This arbitrary power is not to be had by conquest. Nor can any sovereign have it by succession; for no man can succeed to fraud, rapine, and violence. Those who give and those who receive arbitrary power are alike criminal; and there is no man but is bound to resist it to the best of his power, wherever it shall show its face to the world.

Law and arbitrary power are in eternal enmity. Name me a magistrate, and I will name property; name me power, and I will name protection. It is a contradiction in terms; it is blasphemy in religion, it is wickedness in politics, to say that any man can have arbitrary power. In every patent of office the duty is included. For what else does a magistrate exist? To suppose for power, is an absurdity in idea. Judges are guided and governed by the eternal laws of justice, to which we are all subject. We may bite our chains, if we will; but we shall be made to know ourselves, and be taught that man is born to be governed by law; and he that will substitute will in the place of it, is an enemy to God.

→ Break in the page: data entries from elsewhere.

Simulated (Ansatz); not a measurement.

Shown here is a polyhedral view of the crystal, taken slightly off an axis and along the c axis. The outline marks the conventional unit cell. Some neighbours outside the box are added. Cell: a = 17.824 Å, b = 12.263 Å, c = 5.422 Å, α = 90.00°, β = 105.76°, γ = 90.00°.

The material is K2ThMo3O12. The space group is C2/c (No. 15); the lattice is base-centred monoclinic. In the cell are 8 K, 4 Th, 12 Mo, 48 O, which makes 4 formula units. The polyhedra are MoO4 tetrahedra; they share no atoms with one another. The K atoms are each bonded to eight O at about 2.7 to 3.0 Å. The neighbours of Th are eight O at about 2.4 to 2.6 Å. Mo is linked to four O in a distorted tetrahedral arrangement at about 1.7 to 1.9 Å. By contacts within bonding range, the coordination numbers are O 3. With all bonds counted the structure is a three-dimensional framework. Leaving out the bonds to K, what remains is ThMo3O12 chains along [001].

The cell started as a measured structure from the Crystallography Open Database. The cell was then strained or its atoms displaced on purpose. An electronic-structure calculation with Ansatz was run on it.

My Lords, I do not mean to go further than just to remind your Lordships of this, — that Mr. Hastings's government was one whole system of oppression, of robbery of individuals, of spoliation of the public, and of supersession of the whole system of the English government, in order to vest in the worst of the natives

all the power that could possibly exist in any government; in order to defeat the ends which all governments ought, in common, to have in view. In the name of the Commons of England, I charge all this villainy upon Warren Hastings, in this last moment of my application to you.

Therefore, it is with confidence that, ordered by the Commons of Great Britain, I impeach Warren Hastings of high crimes and misdemeanors.

I impeach him in the name of the Commons of Great Britain in Parliament assembled, whose parliamentary trust he has abused.

I impeach him in the name of the Commons of Great Britain, whose national character he has dishonored. I impeach him in the name of the people of India, whose laws, rights, and liberties he has subverted.

I impeach him in the name of the people of India, whose property he has destroyed, whose country he has laid waste and desolate.

I impeach him in the name of human nature itself, which he has cruelly outraged, injured, and oppressed, in both sexes. And I impeach him in the name and by the virtue of those eternal laws of justice, which ought equally to pervade every age, condition, rank, and situation, in the world.

EDMUND BURKE. (Adapted by ROBERT MCLEAn Cumnock.)

22. In 1788 the House of Commons voted that Warren Hastings, late Governor-General of India, should be impeached before the House of Lords for high crimes and misdemeanors. Hastings' management of India had been very advantageous for England, but the measures that he had adopted to obtain certain large sums of money expected of him were most oppressive and unjust to the natives and their rulers. Edmund Burke, a noted Irish statesman and orator, was placed at the head of the commission charged

with conducting the impeachment. The trial, which is one of the most memorable in history both for its length and the brilliancy of its oratory, was protracted for more than six years and resulted in the acquittal of Hastings.

Study carefully the concluding "charge." Try to express the steady growth in intensity through the last six paragraphs. Meaning of impeach?

Practice, first, expressing the gradation in two paragraphs. Then, in three. Then, in four. Then, in five. Then, in six.

SUGGESTIVE QUESTIONS FOR WRITTEN REVIEW

I. What is meant by gradation of thought and emotion?

2. How do the exercises in Chapter XIII differ from those in Chapter V?

3. Wherein lies the difficulty in reading long series of graded thoughts or emotions?

4. Explain the references upon which rests the gradation in No. 9.

5. Wherein lies the gradation in thought in No. 12? 6. How does the gradation in No. 15 differ from that in No. 10?

7. Quote from No. 18 three examples of gradation. 8. Wherein lies the gradation of thought in No. 20? 9. (No. 21.) Paraphrase the following expressions: (a) Ruinous and ignominious situation.

(b) Rescue the ear of majesty from the delusions which surround it.

(c) Sells and sends his subjects to the shambles of a foreign prince.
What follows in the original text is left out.